This chapter consists entirely of the second of Tosamah's two sermons. Much of the text was published earlier in a magazine article, and the whole chapter forms part of the prologue to the author's next book, an autobiographical journey titled The Way to Rainy Mountain. Tosamah is thus closely identified with Momaday himself.
Tosamah opens his sermon with a description of the landscape of his (and Momaday's) birthplace, Oklahoma. The language is richly evocative and poetic, recalling the earlier descriptions of the mesas, mountains, canyons, and plains around Walatowa pueblo. The prairie around the rise called Rainy Mountain is vast, isolate, sublime.

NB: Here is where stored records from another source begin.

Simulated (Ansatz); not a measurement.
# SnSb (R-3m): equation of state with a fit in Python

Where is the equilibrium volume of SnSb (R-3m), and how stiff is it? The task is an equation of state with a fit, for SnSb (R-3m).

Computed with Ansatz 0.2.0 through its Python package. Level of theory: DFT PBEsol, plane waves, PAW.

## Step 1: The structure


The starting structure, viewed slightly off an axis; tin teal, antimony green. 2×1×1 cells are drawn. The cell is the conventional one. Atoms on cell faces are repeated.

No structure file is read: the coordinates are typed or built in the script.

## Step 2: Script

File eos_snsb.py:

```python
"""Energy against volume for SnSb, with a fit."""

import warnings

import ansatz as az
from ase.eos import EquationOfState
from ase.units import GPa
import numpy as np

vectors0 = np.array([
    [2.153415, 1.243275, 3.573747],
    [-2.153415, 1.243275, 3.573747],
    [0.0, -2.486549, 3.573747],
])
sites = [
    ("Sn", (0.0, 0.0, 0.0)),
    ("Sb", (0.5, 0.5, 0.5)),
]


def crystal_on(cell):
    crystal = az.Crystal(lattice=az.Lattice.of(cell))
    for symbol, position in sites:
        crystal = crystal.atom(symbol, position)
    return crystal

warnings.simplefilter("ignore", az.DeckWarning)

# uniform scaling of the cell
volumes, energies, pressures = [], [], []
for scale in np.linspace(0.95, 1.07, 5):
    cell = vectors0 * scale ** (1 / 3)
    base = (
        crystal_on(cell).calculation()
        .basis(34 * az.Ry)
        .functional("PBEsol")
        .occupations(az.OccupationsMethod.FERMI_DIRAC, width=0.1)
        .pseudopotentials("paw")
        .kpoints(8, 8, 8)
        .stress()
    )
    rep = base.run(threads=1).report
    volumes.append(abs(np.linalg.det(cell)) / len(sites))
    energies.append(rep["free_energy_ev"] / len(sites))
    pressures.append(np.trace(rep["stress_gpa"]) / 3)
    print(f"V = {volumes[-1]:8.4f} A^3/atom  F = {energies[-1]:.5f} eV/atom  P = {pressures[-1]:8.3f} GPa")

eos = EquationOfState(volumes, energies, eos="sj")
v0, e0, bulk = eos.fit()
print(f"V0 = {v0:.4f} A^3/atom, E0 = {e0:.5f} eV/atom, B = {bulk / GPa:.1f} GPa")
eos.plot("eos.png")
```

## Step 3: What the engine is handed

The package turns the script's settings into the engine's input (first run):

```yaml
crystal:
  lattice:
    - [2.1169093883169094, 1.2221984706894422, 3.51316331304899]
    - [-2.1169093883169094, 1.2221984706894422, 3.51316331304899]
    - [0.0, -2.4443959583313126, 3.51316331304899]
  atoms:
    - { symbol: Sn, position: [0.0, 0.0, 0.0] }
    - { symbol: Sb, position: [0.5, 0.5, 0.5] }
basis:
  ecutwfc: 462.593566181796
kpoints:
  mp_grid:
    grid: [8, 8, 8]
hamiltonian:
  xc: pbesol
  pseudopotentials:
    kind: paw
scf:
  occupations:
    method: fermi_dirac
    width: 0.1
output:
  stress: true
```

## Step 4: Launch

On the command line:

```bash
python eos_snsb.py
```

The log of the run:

Tosamah/Momaday then begins to tell of his return to his grandmother's house for her funeral, and what he knows of this remarkable woman and the history she was part of. Named Aho, she was born at the last moment of glory of the Kiowas; Tosamah summarizes the end of that moment in the abandonment of the Kiowas on the Staked Plains, southwest of Amarillo, and their eventual surrender and transport to Fort Sill, Oklahoma, to be made wards of the government. Tosamah then moves further back into the traditional history of the Kiowas, from their emergence onto the northern prairie near Yellowstone through their acquisition of the horse, which gave them a mobility that made them nearly invincible rulers of the plains for a hundred years. Tosamah says that his grandmother carried within her a memory of places she had never been but was able to picture perfectly in her mind's eye; he determined to go north and recreate that migration southward, to recapture in spirit some of the glorious history of the Kiowa. He relates the Kiowas' migration to their origin story of having emerged from a hollow log: Coming out of the forest onto the plains, they passed from darkness and enclosure into openness and light.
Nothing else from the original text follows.